The Expo at the Gaylord Opryland Resort and Convention Center provided more than 100 acres of hands-on demonstrations from the top manufacturers of trucks, tractors, ATVs, UTVs, archery equipment and land management technology throughout the weekend, August 12-14. Sponsors like Bass Pro Shops and Ram Trucks, as well as guest performer Jeff Foxworthy, helped draw a crowd of more than 20,000 people.
NRCS was one of hundreds of organizations with exhibits demonstrating ways to best manage and conserve the land. The Expo was held in conjunction with the Mossy Oak True North Seminar Summit, a series designed specifically for hunters, landowners, and land managers wanting to get the most from their properties through wildlife management and habitat development.

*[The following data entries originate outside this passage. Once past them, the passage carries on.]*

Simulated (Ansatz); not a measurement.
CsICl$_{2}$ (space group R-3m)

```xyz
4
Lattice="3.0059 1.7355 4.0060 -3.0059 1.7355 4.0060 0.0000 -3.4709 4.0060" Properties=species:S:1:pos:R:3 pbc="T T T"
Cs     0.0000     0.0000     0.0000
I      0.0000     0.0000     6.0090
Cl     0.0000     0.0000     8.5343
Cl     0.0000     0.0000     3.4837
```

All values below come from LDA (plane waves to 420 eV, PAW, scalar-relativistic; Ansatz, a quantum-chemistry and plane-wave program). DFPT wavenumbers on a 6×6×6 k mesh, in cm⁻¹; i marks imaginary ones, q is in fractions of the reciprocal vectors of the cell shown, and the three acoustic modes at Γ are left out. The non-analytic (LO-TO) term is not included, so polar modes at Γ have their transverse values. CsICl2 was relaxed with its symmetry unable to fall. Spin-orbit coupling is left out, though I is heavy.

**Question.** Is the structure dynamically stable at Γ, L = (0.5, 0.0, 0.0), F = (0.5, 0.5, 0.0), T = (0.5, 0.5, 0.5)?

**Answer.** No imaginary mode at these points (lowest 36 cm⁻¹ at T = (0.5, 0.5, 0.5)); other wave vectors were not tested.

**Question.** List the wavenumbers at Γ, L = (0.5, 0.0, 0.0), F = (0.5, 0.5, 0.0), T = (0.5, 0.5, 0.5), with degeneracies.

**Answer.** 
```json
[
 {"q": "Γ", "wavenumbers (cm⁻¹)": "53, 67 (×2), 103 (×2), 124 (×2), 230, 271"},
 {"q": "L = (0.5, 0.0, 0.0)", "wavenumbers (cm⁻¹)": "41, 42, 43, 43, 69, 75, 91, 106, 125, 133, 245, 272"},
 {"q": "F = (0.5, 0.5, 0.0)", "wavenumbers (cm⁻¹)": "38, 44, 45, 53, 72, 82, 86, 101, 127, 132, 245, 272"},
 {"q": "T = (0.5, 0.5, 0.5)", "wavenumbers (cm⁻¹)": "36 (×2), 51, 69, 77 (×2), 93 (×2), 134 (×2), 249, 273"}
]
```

“We designed the seminar summit to resemble a land and wildlife management university with cutting-edge topics presented by the nation's top experts,” said Brian Murphy, CEO of Quality Deer Management Association.
White gave one of two keynote speeches over the weekend, which he used to describe best land management practices and present before and after images of successful conservation initiatives.
One of these initiatives is the Migratory Bird Habitat Initiative. With guidance from NRCS, farmers created almost half of a million acres of “instant” wetlands for migratory birds. Developed in response to the Deepwater Horizon oil spill, the “instant” wetlands provided almost half of the kilocalories needed by the bird population of Louisiana, said White.
Those same acres are being agriculturally productive this summer with rice, cotton and soybean.
“In the summer, these landscapes produce food for us and this fall they're going to be flooded to provide habitats for wildlife,” he said. “Next spring, they'll drain them again.”
In order to best communicate the success of initiatives that allow farmers and ranchers to restore wildlife while also being productive, White hopes to “beef up” the science and technology within NRCS to quantify the results of conservation. Knowing what is actually occurring on the land within areas like nutrient management and edge-of-field monitoring will help farmers and ranchers understand the benefits of conservation, he said.
This can be demonstrated with the Sage Grouse Initiative, which has the technology to show that two more inches of height in residual vegetation will translate in an eight percent increase in nesting survival.
“Now we're being able to say if we increase grass height two inches, we can improve conservation acres,” he said.
The best way to continue improving communication through technological advances like the Sage Grouse Initiative with the upcoming budget cutbacks is to streamline and consolidate as many areas as possible, White said. Ways to make NRCS programs more efficient and less costly include improving administrative and business processes. One example is the ranking system for the Environmental Quality Incentives Program (EQIP), which he says could be designed to provide funding more often instead of just every six months. That way, field workers from NRCS could work with a farmer and write up a contract on the same day to begin field work right away.
“I think the whole area of program consolidation is one that Congress will take a real close look at for the 2012 Farm Bill. I think there is a lot to gain by eliminating duplications and adding some more consistency,” he said. “We've got a mish mash of stuff and I would hope that Congress takes a serious look at how we can improve and make it simpler for the customers out there.”
White was named Chief of the Natural Resources Conservation Service in 2009. He began his 33-year career with the Natural Resources Conservation Service (NRCS) as a conservation aid in Missouri. He was detailed to Senator Tom Harkin's Capitol Hill office, where he helped the Senate Committee on Agriculture, Nutrition & Forestry craft the Conservation Title of the 2008 Farm Bill. His work in Washington, D.C. also included two details to the staff of Senator Richard Lugar, in support of agriculture committee work on energy and alternative fuels and the 2002 Farm Bill.